Monday, April 21, 2008

World 'may face deepest recession in 30 years'

World 'may face deepest recession in 30 years'
22 April, 2008

But govts can lessen the pain by acting swiftly to stabilise markets: Tony Tan

By Bryan Lee, Economics Correspondent, THE STRAITS TIMES

ST PHOTO: LIM WUI LIANG
THE world could be facing its worst recession in three decades, but governments can lessen the effects of the downturn if they act decisively within the next three to four months.

The warning came from Dr Tony Tan, the deputy chairman of the Government of Singapore Investment Corporation (GIC), who urged policymakers to take strong action to stabilise investment markets and sentiment amid the extreme uncertainty surrounding the global economy.

'We could be facing a recession which is longer, deeper and wider than any recession that we have encountered in the last 30 years,' he said yesterday.

'The next few years may well be among the most challenging years for GIC since our establishment in 1981.'

As for the GIC's recent investments in global banks UBS and Citigroup, Dr Tan said these long-term investments will 'give us good returns when markets stabilise and economic conditions return to more normal levels'.

The world economy and its financial markets are in turmoil, triggered by a mortgage crisis in the United States that is still unfolding.

The crisis of confidence has led central banks, especially the US Federal Reserve, to intervene in unprecedented ways to avert a seizure in the world's banking system.
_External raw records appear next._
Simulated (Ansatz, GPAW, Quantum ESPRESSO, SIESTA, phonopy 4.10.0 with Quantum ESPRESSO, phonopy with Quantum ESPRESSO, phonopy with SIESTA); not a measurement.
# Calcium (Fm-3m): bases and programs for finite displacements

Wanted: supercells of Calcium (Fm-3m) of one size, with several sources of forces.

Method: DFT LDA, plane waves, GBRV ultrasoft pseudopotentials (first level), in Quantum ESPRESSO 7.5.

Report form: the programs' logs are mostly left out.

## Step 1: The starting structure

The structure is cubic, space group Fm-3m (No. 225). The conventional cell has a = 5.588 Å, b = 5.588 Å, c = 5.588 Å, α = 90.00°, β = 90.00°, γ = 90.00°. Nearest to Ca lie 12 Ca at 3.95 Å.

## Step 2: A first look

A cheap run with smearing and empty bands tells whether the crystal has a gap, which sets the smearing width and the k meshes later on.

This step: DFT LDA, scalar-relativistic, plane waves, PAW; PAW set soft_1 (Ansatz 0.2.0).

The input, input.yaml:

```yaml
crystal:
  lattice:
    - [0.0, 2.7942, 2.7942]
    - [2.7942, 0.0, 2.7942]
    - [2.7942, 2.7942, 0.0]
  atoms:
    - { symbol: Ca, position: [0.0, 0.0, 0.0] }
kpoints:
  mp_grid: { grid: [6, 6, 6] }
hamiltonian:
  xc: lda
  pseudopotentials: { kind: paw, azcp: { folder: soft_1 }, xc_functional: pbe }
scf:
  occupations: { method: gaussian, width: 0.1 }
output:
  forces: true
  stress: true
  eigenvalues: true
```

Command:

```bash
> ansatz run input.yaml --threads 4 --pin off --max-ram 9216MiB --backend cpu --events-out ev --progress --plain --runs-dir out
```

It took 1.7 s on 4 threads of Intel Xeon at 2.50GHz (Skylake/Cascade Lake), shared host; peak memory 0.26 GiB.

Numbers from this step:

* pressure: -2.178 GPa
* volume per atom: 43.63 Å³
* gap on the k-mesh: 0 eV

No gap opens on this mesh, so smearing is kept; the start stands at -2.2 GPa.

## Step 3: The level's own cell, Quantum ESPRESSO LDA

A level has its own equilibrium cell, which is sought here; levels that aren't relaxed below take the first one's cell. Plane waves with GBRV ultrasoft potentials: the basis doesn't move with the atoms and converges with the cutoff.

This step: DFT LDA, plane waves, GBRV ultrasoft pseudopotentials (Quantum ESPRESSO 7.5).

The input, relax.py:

Dr Tan told about 500 staff at the GIC's first annual staff conference: 'The prospects for the US economy and possibly even the world economy are fraught with considerable downside risks.'

He warned that financial markets will be 'extremely nervous and volatile over the next one to two years'.

But the pain can be reduced and shortened if policymakers around the world act swiftly, he said. By doing so, 'investment markets and sentiments can turn around sharply'.

The alternative is that market forces would be left to themselves to stabilise the US housing sector, which would be a 'considerably more painful and long-drawn process'.

Dr Tan said the GIC has been alert to the prospect of the current problems since last year and moved its portfolio to a more conservative posture by selling some shares and holding on to the cash.

Such a move, said Dr Tan, had not been taken for 'quite some time'. And it provided liquidity for the GIC's subsequent investments into UBS and Citigroup.

The GIC has beefed up its management structure over the past nine months. After creating four senior posts in July last year, the GIC set up three group-level committees to oversee operations, investments and risks across its three main units.

The management committee is helmed by managing director Lim Siong Guan and looks into organisational, business and personnel issues.

The investment committee is charged with developing and implementing asset allocation policies and investment strategies. Led by chief investment officer Ng Kok Song, it also does regular reviews of the risk and performance of the GIC's various investments.

Finally, the risk committee provides oversight and guidance for the GIC's risk management policies and practices. It is led by chief risk officer Sung Cheng Chih.

Mr Ng's and Dr Sung's appointments were two of the new posts created last July. The other appointments were for GIC's asset management arm. GIC managing director Lee Ek Tieng was made chairman of the subsidiary and Mr Quah Wee Ghee, president.

'This management structure enables GIC to have groupwide oversight on our operations, investments and risks,' said Dr Tan.

But it also gives sufficient autonomy to the GIC's investment subsidiaries - asset management, real estate and special investments - so that they can respond in a timely fashion to changes in investment circumstances, he added.